Hargis was a member of CSUN’s Alpha Xi Delta Sorority. She led many fundraising efforts for the chapter’s philanthropy cause of Autism Speaks. A GoFundMe page is set up to raise money for both families to cover funeral costs.
After the committee took a brief moment of silence, Merida commenced the floor for an open forum. CSUN student Matthew Contreras, 22, and the Regional Director for the Yes on Prop 16 campaign urged AS members to spread the word regarding prop 16 and encourage others to vote yes.
“I really need all of you to help me practice what we preach here at CSUN,” Contreras said. “We so often say that CSUN has a diverse population of students, when in fact, I think we should be challenging that narrative.”
The proposition set to appear on the Nov. 3 general election ballot calls to restore affirmative action involving race-based or sex-based preferences in California.
“We have seen a steady decrease in the Latinx and Black students in public institutions. I need your help to change that today. Prop 16 would allow voters to reinstate affirmative action programs,” Contreras said. “I’m asking you to pass a resolution to do everything you can to support this ballot measure here at CSUN.”
Senator Michael Meeks was recognized for his work on the AS sponsored webinar called “Criminal Justice: Fixing a Broken System,” which was held on Sept. 10-11. The event sought to open communication between the student body and faculty to help AS determine how the organization should respond to the movement against police brutality and imagine what a new system could look like.
“We feel AS has a duty to speak out on political issues as it reflects how students feel. We felt a responsibility to do something in this time to recognize the movement going on, and attempted to conceive of something we could do for students that could keep the movement pushing forward,” Meeks said. “We wanted to hear from our professors with expertise on the subject and give them an opportunity to hear and connect with students to figure out what folks on the ground want. But broadly, it was a moment for the campus to come together, learn, and have a conversation.”
Meeks said he may organize another event before the end of the school year, but in the meantime he intends on making followup resolutions to the webinar at upcoming AS meetings.

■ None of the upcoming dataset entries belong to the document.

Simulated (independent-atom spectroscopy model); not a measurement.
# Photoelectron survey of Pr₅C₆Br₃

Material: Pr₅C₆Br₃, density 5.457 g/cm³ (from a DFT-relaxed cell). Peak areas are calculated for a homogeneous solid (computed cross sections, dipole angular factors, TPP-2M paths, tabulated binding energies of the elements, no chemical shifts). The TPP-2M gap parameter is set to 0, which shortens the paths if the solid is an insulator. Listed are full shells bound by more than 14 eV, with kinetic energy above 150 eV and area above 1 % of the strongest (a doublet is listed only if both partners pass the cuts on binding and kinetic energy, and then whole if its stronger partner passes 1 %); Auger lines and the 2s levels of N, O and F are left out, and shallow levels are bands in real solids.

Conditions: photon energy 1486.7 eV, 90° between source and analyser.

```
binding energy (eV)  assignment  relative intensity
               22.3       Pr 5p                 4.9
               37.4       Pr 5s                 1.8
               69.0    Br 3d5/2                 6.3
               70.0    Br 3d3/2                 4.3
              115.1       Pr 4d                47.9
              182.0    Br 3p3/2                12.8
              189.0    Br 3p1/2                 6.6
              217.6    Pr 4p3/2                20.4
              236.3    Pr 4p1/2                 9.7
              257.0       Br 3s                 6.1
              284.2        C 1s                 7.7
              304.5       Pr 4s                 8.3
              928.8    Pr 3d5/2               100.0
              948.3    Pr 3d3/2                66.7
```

Senator Meeks motioned to nominate and approve the Internal Affairs Committee chair after Nolan Dafesh, the previous chair, resigned on Sept. 4 due to a scheduling conflict.
AS Vice President Deion Turner appointed Senator Tiffany Abodoh for the second time, who respectively accepted, and was unanimously elected as committee chair.
Senator Isabella Rizzo motioned to nominate and approve a senate representative to the Diversity and Inclusion Committee. Turner nominated Senator Jordan Franco for the position, which was voted upon and passed unanimously.